Common Mistakes at Stage 3

  • Promoting top performers into management without training. Your best SDR is not necessarily your best SDR Manager. Your top AE is not necessarily a good VP of Sales. Management is a different skill set. If you promote without investing in management training, you lose a great IC and gain a mediocre manager.
  • Under-investing in RevOps. Companies at this stage often treat RevOps as an afterthought — someone who maintains the CRM and runs reports. RevOps should be a strategic function that designs processes, builds dashboards, and identifies bottlenecks in the revenue machine. Invest accordingly.
  • Growing headcount faster than process. Every new hire you add before the process can absorb them creates drag. If your onboarding takes 90 days but you are hiring two SDRs per month, you will have a bench of half-ramped reps who are consuming management time without producing proportional output.

Stage 4: Scale — The Full GTM Organisation

Company profile: $15M+ ARR. 150+ employees. Multiple product lines, market segments, or geographies. Series C+ or approaching profitability. The company is optimising efficiency as much as growth.

The Org Chart

At Stage 4, the GTM organisation is a fully developed machine with executive leadership, multiple management layers, and deep specialisation.

Executive layer:

  • CRO (Chief Revenue Officer) — owns the entire revenue number across sales, marketing, and customer success. The CRO ensures alignment between all revenue-generating functions and reports directly to the CEO.
  • VP of Sales — manages the sales organisation, including AE teams, sales managers, and potentially a sales engineering function. Reports to the CRO.
  • VP of Marketing — manages the marketing organisation, including demand generation, content, product marketing, brand, and marketing operations. Reports to the CRO.
  • VP of Customer Success — manages the post-sale function, including onboarding, account management, and renewals. Reports to the CRO.

Sales organisation:

  • Sales Managers (2-4) — each managing a team of 5-8 AEs, segmented by deal size, vertical, or geography.
  • AE Team (10-25) — segmented into SMB, mid-market, and enterprise tiers, each with its own sales motion, deal cycle, and quota.
  • SDR Team (8-15) — segmented to align with AE segments. Inbound SDRs handle marketing-qualified leads. Outbound SDRs prospect into target accounts.
  • SDR Manager(s) — one or more SDR Managers, depending on team size. Typically one manager for every 6-8 SDRs.
  • Sales Engineers (2-4) — technical specialists who support complex deals with product demos, proof-of-concept deployments, and technical validation.

Marketing organisation:

  • Demand Generation (2-4) — paid media, webinars, events, and conversion optimisation.
  • Content Marketing (2-3) — blog content, thought leadership, SEO, and organic growth.
  • Product Marketing (1-3) — positioning, messaging, competitive intelligence, launch management, and sales enablement content.
  • Marketing Operations (1-2) — marketing automation, lead scoring, attribution, and data management.

Revenue Operations:

  • RevOps Manager — leads the function and reports to the CRO.
  • Sales Operations Analyst — focused on sales process, pipeline analytics, and forecasting.
  • Marketing Operations Analyst — focused on marketing automation, attribution, and campaign analytics.
  • Systems Administrator — manages the tech stack: CRM, marketing automation, sales engagement platform, BI tools, and integrations.

Key Characteristics

Stage 4 is about optimisation, alignment, and efficiency. The company has proven it can grow. The question shifts from "can we sell this?" to "how do we sell this more efficiently, in more markets, to more segments, with predictable unit economics?"

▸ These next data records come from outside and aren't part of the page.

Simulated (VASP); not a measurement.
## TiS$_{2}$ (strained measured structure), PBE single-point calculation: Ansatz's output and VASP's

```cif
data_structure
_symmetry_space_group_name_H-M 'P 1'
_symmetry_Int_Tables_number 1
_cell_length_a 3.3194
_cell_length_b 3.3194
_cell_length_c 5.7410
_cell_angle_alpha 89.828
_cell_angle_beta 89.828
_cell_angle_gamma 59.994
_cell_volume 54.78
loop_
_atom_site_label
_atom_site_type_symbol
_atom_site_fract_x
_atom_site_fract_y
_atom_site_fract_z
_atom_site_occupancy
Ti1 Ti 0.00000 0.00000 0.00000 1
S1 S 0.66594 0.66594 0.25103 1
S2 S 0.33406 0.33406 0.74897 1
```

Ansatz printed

The CRO role is the centrepiece of Stage 4. Before the CRO, sales and marketing typically operated as parallel functions with separate leadership, separate metrics, and separate goals. The CRO unifies these under a single revenue target. Marketing is measured not just on MQLs, but on pipeline contribution and revenue influence. Sales is measured not just on closed-won, but on sales cycle efficiency and customer lifetime value. Everyone is rowing in the same direction.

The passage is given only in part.